-
Notifications
You must be signed in to change notification settings - Fork 0
strided_perm::copy_into is 4x slower than Julia permutedims! for high-rank binary tensors #114
Description
Summary
strided_perm::copy_into is 4x slower than Julia's permutedims! when copying a 24-dimensional binary tensor (all dims = 2, 16M elements) with a scattered permutation.
Benchmark (AMD EPYC 7713P, 1T)
Reproducing step 408 of tensornetwork_permutation_light_415 — the single most expensive step (79% of total time).
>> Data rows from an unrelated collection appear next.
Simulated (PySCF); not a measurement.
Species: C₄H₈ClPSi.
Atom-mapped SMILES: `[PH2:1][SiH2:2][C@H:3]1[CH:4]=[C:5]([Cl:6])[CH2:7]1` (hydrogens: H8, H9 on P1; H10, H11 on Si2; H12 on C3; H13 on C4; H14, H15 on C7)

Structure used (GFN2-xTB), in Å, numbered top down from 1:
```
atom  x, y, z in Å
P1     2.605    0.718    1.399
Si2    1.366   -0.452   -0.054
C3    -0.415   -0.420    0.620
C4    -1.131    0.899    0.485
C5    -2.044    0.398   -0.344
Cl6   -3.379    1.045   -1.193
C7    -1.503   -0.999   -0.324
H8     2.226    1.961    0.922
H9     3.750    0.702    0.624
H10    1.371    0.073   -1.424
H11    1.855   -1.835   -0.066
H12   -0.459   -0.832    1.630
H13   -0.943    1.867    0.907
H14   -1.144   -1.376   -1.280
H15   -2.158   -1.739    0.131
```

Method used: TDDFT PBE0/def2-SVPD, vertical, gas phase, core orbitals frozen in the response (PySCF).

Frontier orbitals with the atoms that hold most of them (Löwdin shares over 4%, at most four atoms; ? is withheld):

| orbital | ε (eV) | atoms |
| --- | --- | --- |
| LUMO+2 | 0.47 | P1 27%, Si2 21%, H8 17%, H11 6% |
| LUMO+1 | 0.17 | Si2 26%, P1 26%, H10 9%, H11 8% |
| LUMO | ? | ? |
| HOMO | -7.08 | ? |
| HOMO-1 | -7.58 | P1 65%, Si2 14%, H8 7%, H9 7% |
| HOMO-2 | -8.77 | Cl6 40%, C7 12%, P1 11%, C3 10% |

| Operation | Rust (strided_perm) |
Julia (permutedims!) |
|---|---|---|
| Copy B (16M f64, scattered 24-dim perm) | 236 ms | 58 ms |
The tensor has 24 dims of size 2 with a fully scattered permutation:
dims: [2, 2, 2, ..., 2] (24 dims)
strides: [16, 1024, 8388608, 4096, 1048576, 1, 8, 131072, ...]
Reproduction
See micro_bench/step408_bench.rs and micro_bench/step408_fair.jl in the benchmark suite.
Approach: Adopt Julia permutedims! strategy
Julia's Base.permutedims! uses a recursive dimension-stripping approach (see multidimensional.jl). The current strided_perm uses an HPTT-inspired blocked copy with 4×4 micro-kernel, which is optimized for large dims but has high overhead for rank-24 tensors where every dim is size 2.
Proposed fix: Add a specialized path in strided_perm::copy_into for high-rank, small-dim tensors that mirrors Julia's recursive approach — strip one dimension at a time, recurse on the remaining, with cache-friendly traversal order.
Context
This is the dominant bottleneck for tensor network contractions with many binary indices. Step 408 alone accounts for 79% of total contraction time. Related: #115, #116.